Sunday, September 8, 2013

Oblivion

In 2017, a group of alien invaders called Scavengers attack Earth. Humanity prevails, but the resulting war makes the planet’s surface uninhabitable. The majority of the survivors have migrated to the space station Tet while a few remain stationed in sky towers to service energy harvesting drones. Jack Harper (Tom Cruise) is one such drone technician. Though he has taken his coworker Vika (Andrea Riseborough) as a lover, he is haunted by trace memories of a woman (Olga Kurylenko) from his past. When Jack witnesses the drones behaving erratically, he begins to realize that there is more to his world than he knows.

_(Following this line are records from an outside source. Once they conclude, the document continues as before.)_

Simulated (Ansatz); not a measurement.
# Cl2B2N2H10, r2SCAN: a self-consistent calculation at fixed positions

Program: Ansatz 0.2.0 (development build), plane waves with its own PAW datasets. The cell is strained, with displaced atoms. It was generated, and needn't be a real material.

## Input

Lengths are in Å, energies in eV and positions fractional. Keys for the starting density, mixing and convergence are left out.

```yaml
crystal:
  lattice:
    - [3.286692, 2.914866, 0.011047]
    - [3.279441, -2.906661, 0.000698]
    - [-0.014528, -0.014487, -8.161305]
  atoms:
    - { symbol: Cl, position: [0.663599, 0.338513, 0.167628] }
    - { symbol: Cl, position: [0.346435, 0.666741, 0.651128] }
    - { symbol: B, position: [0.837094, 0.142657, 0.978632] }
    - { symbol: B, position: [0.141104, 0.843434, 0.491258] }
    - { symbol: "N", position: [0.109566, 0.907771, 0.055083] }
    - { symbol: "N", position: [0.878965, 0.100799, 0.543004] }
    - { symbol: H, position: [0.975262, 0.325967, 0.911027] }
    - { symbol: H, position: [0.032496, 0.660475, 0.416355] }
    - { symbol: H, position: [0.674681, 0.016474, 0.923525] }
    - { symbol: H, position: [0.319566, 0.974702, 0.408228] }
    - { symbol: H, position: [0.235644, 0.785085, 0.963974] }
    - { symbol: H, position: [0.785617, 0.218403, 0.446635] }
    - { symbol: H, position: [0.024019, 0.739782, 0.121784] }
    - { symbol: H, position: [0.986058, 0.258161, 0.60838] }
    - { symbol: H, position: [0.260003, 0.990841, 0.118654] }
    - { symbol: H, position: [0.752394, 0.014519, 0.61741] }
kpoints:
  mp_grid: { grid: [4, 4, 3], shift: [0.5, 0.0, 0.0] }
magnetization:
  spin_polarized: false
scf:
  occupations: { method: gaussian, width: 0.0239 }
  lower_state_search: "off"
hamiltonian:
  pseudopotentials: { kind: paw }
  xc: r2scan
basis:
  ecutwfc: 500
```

Oblivion is the brainchild of Tron: Legacy director Joseph Kosinski, and it owes more than a passing debt to his previous film. The nifty “bubble ship” helicopter that Jack pilots is more than a little reminiscent of a light cycle, especially during the film’s chase and combat scenes. Were that the extent of the homage, there would be no qualms raised. Unfortunately, Oblivion has nary an original idea to offer, borrowing shamelessly from everything from Portal to The Matrix to Independence Day. The resulting patchwork plot is as contrived as it is unoriginal.

Though the cast features some big names, they do not exactly elevate the material. Action veteran Cruise does the requisite running and jumping and bleeding and yelling, yet as a protagonist, Jack is merely adequate and not particularly memorable. An enigmatic, poetry-reciting, gun-toting Morgan Freeman is in good form; unfortunately, his screen time is minimal. Kurylenko and Riseborough at least try to give their characters emotional depth, but the roles are thinly drawn and often illogical. Melissa Leo, sporting an unnerving Texas twang, fares the best as Jack and Vika’s mission control.

Disappointing as it may be, Oblivion is rescued from abject failure by quality aesthetics. At times, it’s a breathtakingly beautiful film, and it offers great visual contrasts: the placid sky, the ruined Earth, the white-clad survivors, and the black-armored Scavengers. French electronic band M83, like compatriots Daft Punk before them, delivers an appropriately epic soundtrack.

On a visual level, Oblivion offers enough to sights and sounds to justify its two-hour existence, but its cliché-ridden story will inevitably remind you that you can spend those two hours watching better films.